Timothy McVeigh's rhetoric may have been more extreme, but it was indistinguishable from the more college-polished and aged rhetoric of anti-government reactionaries now pretending to speak for American ideals under the banner of patriots, tea parties, Fox News's hacking of the "fair and balanced" parody, or more establishment oriented zealots in Congress. The common denominator is exclusion and heresy: those who supposedly belong to "true" American values, and those who don't. Al-Qaeda's loyalty oath is identical: those who belong to "true" Islamic values and those who don't. Either way, the inclusive, tolerant, broad-minded, and yes, multicultural outlook is under siege by fundamentalism in virtually every part of society as we know it: cultural, political, economic, religious. Timothy McVeigh and Anders Breivik used bombs and rifles. More seasoned zealots use rhetoric and policies. The ongoing march of folly over the national debt is merely one example among many.

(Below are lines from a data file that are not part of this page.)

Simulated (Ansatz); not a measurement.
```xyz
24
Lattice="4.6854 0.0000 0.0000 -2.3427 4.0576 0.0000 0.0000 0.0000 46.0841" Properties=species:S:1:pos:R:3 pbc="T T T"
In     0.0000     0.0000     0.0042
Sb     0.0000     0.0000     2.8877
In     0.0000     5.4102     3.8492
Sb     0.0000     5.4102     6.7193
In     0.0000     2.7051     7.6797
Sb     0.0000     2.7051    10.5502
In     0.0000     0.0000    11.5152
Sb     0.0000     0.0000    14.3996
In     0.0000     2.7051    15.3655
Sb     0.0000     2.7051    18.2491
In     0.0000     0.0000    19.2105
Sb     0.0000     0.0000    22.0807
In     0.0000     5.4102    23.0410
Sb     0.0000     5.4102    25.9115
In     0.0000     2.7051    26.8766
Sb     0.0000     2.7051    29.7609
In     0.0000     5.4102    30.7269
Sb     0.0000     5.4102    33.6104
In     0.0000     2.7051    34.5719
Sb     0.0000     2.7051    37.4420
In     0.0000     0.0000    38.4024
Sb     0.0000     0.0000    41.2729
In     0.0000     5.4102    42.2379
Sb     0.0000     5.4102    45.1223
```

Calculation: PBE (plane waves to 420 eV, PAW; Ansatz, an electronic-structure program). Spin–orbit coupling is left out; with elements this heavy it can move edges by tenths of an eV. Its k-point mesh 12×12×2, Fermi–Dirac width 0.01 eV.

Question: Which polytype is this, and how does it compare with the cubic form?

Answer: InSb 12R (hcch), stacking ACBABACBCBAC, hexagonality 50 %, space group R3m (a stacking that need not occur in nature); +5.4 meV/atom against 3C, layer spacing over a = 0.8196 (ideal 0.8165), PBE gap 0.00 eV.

"We tend to think of national security narrowly as the risk of a military or terrorist attack," the columnist Nicholas Kristof writes today. "But national security is about protecting our people and our national strength -- and the blunt truth is that the biggest threat to America's national security this summer doesn't come from China, Iran or any other foreign power. It comes from budget machinations, and budget maniacs, at home."

Islamists who may want us harm need only sit back and enjoy the view. They might as well have outsourced the job to their Christian brethren, with plenty of assists from mainstream conservatives. There's no segregating these demons and maniacs. They're an integral part of western culture. They're us.